A report released by the National Academy of Sciences states: The Renewable Fuel Standard, which mandates that 35-billion gallons of ethanol-equivalent biofuels and 1-billion gallons of biomass-based diesel be consumed in the United states by 2022, is not likely to be met. The report continues: even if RFS is to be achieved, it may not be effective in addressing global greenhouse-gas emissions because the extent of emissions reductions depends to a great degree on how the biofuels are produced and what land-use or land-cove changes occur in the process.
But, the Advanced Ethanol Council disagrees. AEC Executive Director Brooke Coleman says - it is discouraging to see the National Research Council miss an opportunity to cast the RFS in the proper light. Congress was seeking a sober analysis of the RFS, and regrettably, this is not it. According to Coleman, - the most glaring problem is the Council analyzed the ongoing development of the biofuels industry in a vacuum which comes at great economic and environmental cost to the consumer.
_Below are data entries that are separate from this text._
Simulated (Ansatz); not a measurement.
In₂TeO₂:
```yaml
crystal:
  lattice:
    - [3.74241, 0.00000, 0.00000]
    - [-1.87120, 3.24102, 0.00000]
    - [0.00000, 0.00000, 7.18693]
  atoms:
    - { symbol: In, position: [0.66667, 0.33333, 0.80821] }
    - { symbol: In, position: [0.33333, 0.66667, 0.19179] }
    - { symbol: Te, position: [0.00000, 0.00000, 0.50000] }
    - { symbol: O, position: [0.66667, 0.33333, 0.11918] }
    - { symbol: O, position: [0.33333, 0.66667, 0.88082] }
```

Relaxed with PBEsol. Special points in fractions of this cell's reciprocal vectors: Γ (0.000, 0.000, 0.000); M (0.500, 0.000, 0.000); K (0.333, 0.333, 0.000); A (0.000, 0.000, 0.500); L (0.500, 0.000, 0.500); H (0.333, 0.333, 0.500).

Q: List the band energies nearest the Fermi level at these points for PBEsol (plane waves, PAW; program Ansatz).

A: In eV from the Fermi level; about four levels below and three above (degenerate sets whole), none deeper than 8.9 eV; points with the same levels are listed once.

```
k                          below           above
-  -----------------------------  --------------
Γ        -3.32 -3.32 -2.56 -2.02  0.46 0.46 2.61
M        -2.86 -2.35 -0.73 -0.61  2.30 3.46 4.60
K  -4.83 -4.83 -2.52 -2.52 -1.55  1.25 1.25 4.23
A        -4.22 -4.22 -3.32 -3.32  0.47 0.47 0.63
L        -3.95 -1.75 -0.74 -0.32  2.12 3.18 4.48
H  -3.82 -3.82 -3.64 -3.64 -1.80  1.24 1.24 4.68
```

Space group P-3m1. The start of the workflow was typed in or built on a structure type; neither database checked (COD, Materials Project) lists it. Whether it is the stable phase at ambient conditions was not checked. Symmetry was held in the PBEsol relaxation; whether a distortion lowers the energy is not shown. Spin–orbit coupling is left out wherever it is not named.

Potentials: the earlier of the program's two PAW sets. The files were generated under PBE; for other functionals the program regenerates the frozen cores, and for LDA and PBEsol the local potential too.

Meanwhile, the Renewable Fuels Association cautions this report should be interpreted with extreme caution. RFA Vice President Geoff Cooper says - global demand for energy continues to escalate, yet this report chooses to focus on the perceived shortcomings of conventional and next-generation biofuels. While today’s report does recognize some of the improvements in biofuels production, it also rehashes many of the well-worn criticisms that have been discredited time and again.